Search code examples
pngcropghostscript

PDF to PNG using Ghost Script - crop to top third of page


I am trying to convert a PDF file to an image, and in the process crop to the first third(approx) of top of the first page.

This command gives me the whole page and changing the -g option crops toward the bottom left corner if I make the values smaller.

for %%x in (*) do "......\program\gs\gs9.23\bin\gswin32c.exe" -g2500x3300 -dFIXEDMEDIA -dMaxBitmap=500000000 -dAlignToPixels=0 -dGridFitTT=2 -sDEVICE=pngalpha -dTextAlphaBits=4 -dGraphicsAlphaBits=4 -r300x300 -dBATCH -dNOPAUSE -dFirstPage=1 -dLastPage=1 -SOutputFile="%%~nx.png" "%%~nx.pdf"

I want the smaller image so that OCR on the image is then faster, and most letters/docs I am dealing with have the information I am after in the top third.


Solution

  • The origin (0, 0) of the PostScript page (and the PDF page) is at the lower left. So by reducing the media size you make the uppermost portion of the content lie off the media and therefore its not rendered.

    So what you need to do is reduce the size of the media (which you have done) **and* translate the origin so that the top of the content lies on the media.

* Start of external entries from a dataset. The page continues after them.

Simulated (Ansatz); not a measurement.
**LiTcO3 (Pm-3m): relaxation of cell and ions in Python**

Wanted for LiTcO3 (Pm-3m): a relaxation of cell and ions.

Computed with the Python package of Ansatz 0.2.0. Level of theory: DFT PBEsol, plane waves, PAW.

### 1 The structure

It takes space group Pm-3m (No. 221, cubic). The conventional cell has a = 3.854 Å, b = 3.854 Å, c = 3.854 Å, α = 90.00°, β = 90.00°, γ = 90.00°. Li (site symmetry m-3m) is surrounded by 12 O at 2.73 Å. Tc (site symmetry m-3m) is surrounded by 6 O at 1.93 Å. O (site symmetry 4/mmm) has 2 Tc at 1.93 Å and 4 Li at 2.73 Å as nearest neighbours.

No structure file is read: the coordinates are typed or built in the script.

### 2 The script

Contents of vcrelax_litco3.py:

    Try adding -c "<< /BeginPage {-300 0 translate} >> setpagedevice" -f before the input PDF file. That should translate the origin to be 1 inch below the bottom of the media at 300 dpi which should make 1 inch more of the top of the page, and 1 inch less of the bottom of the page render.

    Obviously since I don't know how large your content is, I can't give you an exact answer.